Abuja (Sundiata Post) – The country’s external reserves fell by $520.22 in five weeks, figures obtained from the Central Bank of Nigeria revealed.
According to CBN’s data on movement in reserves, the figures which stood at $33.396bn as of October 31, 2023 fell to $33.004bn as of December 7, 2023.
The CBN had earlier revealed that the reserves which commenced January 3, 2023, at $37.07bn fell to $33.237bn as of September 29, 2023.
Speaking recently at the Chartered Institute of Bankers of Nigeria’s 58th Annual Bankers’ Dinner and Grand Finale of the Institute’s 60th anniversary in Lagos, the Governor, CBN, Olayemi Cardoso, said, in recent years, the continuous decline in Nigeria’s crude oil production had further weakened the already inadequate economic diversification.
He said, “This has led to a decline in government revenue and foreign exchange inflows, while simultaneously witnessing a growth in public expenditures and a deterioration in macroeconomic indicators, which has constrained our policy options. Consequently, we have seen the fiscal deficit and public debt increase, placing additional strain on external reserves and contributing to exchange rate instability.”
A thorough assessment of the economy revealed significant challenges, including high and rising inflation, inadequate foreign exchange supply, depreciation of the exchange rate, limited external reserves, weakened output, and high unemployment, he said.
These challenges, he added, had led to increased interest rates, discouraging investments in productive activities.
Within the banking system, he said, high inflation had affected asset quality and solvency ratios.

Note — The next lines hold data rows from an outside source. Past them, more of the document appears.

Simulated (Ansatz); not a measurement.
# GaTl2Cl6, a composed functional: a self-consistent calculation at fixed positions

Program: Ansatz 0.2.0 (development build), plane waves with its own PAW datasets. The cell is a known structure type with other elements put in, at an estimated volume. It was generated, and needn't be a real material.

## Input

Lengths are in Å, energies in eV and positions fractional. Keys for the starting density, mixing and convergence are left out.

Additionally, the persistent depreciation of the naira poses a significant risk for domestic banks with foreign exchange exposures, Cardoso said.
However, he added, “The removal of petrol subsidy and the adoption of a floating exchange rate, among other government policies, are anticipated to have positive effects on the economy in the medium-term.
“These measures are expected to enhance investor confidence, attract capital inflows, stimulate domestic investment, and ultimately improve the level of external reserves.”